The Li-ion market is expected to grow to over $430 billion by 2033, driven by demand for electric vehicles, a recent report by IDTechEx predicts.
According to the market analyst, electric vehicles remain the key driver behind the Li-ion market, and electric cars will be the largest market for Li-ion batteries over the next 10 years. As a result of its growing importance, the EV market is expected to be a key determinant of the Li-ion battery technologies used and developed from now on.
Looking at cathode choices specifically, IDTechEx notes that the past decade has seen the majority of the EV market outside China rely on NMC (nickel-manganese-cobalt oxide) and NCA (nickel-cobalt-aluminum oxide) cathodes due to their high energy density, which provides long EV ranges.
These technologies, however, have evolved over time. As an example, the report mentions the increasing nickel content used in cathode materials to the detriment of the amount of cobalt.
“NMC 111 (equal parts Ni, Mn, Co) has been replaced by NMC 532 and NMC 622, the use of NMC 811 is expanding, and major cathode manufacturers are looking to move toward 90+% nickel in NMC and NCA,” the dossier points out. “This is being driven by a desire to reduce expensive and potentially problematically sourced cobalt, as well as to increase capacity and energy density as much as possible. Difficulties remain in ensuring the safety and longevity of these materials.”
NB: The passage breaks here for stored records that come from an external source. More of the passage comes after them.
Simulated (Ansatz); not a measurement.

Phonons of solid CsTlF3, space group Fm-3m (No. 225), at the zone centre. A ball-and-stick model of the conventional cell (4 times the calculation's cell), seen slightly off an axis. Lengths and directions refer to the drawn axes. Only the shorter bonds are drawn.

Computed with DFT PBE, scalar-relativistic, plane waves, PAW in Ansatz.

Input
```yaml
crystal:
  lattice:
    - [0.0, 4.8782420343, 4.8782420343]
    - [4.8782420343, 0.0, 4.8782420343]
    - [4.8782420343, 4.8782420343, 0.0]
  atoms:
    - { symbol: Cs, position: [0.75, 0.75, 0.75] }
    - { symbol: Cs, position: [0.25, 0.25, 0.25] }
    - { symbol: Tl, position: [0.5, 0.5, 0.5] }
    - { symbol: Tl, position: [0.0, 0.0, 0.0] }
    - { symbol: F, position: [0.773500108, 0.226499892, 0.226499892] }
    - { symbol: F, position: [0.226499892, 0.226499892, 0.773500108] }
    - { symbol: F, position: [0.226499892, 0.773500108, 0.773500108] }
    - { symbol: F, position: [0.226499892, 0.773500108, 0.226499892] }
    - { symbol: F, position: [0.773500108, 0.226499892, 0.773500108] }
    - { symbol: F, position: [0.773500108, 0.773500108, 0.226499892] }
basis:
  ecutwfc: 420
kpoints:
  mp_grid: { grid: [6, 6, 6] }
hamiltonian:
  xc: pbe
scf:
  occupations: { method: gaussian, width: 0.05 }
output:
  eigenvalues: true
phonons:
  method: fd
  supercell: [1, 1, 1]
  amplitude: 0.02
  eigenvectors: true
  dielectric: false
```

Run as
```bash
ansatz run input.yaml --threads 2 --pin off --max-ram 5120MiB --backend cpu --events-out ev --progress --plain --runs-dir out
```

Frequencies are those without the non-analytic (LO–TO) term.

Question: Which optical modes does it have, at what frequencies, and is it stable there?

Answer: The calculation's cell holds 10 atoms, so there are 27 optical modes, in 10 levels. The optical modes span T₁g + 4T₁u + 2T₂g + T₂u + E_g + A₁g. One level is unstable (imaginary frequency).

In the view of the market analyst, while NMC and NCA cathodes will remain important, especially in Europe and North America, pressures seen on battery prices through 2021 and 2022, and the potential for future material supply disruptions, will continue to force EV makers and battery manufacturers to re-think strategies. Examples are Tesla, Volkswagen, Ford, and Stellantis, who have outlined plans to make use of cheaper LFP (lithium iron phosphate) cathodes in some regions for mass-market or lower-cost vehicle segments.
“LFP has already regained market share over the past two years due to its recapture of EV market share in China in particular. IDTechEx expects LFP’s share of the total Li-ion market (by GWh) to increase over the next 10 years.”
The document also predicts that LFP production capacity will grow at a CAGR of ~31% over the next five years, while NMC and NCA production capacity is expected to grow at a CAGR of ~19%.
“This growth in LFP will be driven by pressure to reduce battery prices for both electric vehicles and stationary battery storage systems. While LFP is already well suited for stationary applications, for an electric vehicle, where energy density remains a key performance metric, technological innovations could help minimize the impact of its lower energy density compared to NMC/NCA and make LFP an even more attractive proposition,” the report states. “These improvements could stem from the use of silicon anodes, cell-to-pack designs, or other drivetrain efficiency gains.”
The problem IDTechEx sees with the push to limit reliance on cobalt and nickel by shifting to LFP is that reliance on China is set to grow, as the vast majority of LFP production is coming from Chinese companies operating domestically with relatively few plans for LFP production outside the country.
The market researcher notes that in addition to the “traditional” cathode chemistries, high manganese cathodes have started garnering attention, with South Korea’s EcoPro BM and Belgium’s Umicore joining BASF in outlining their intention to commercialize high manganese cathodes.
“Development of these cathodes is also driven by a desire to reduce costs, while they also benefit from allowing comparable energy density to NMC/NCA. Voltage fade and low cycle life remain key barriers to adoption,” the whitepaper reads.
LNMO (Lithium Nickel Manganese Oxide) cathodes, which are cobalt-free and high-voltage, may also join the race as they offer comparatively low costs and opportunities for improving the efficiency of battery pack designs.
These cathodes are seen as capable of reducing lithium consumption by having a lower kg/kWh lithium intensity compared to other cathodes, which could become highly important if supply constraints materialize and manufacturers are forced to find ways to minimize the impact of high lithium prices.
The issue with LNMOs is that, like the high-manganese cathodes, cycle life, as well as the need for a stable electrolyte, remain key barriers.
“Ultimately, IDTechEx forecast that NMC, NCA, and LFP will continue to be the dominant cathode materials used through to 2033, with the choice of material determined by a trade-off between price, performance, application suitability, and availability,” the dossier states.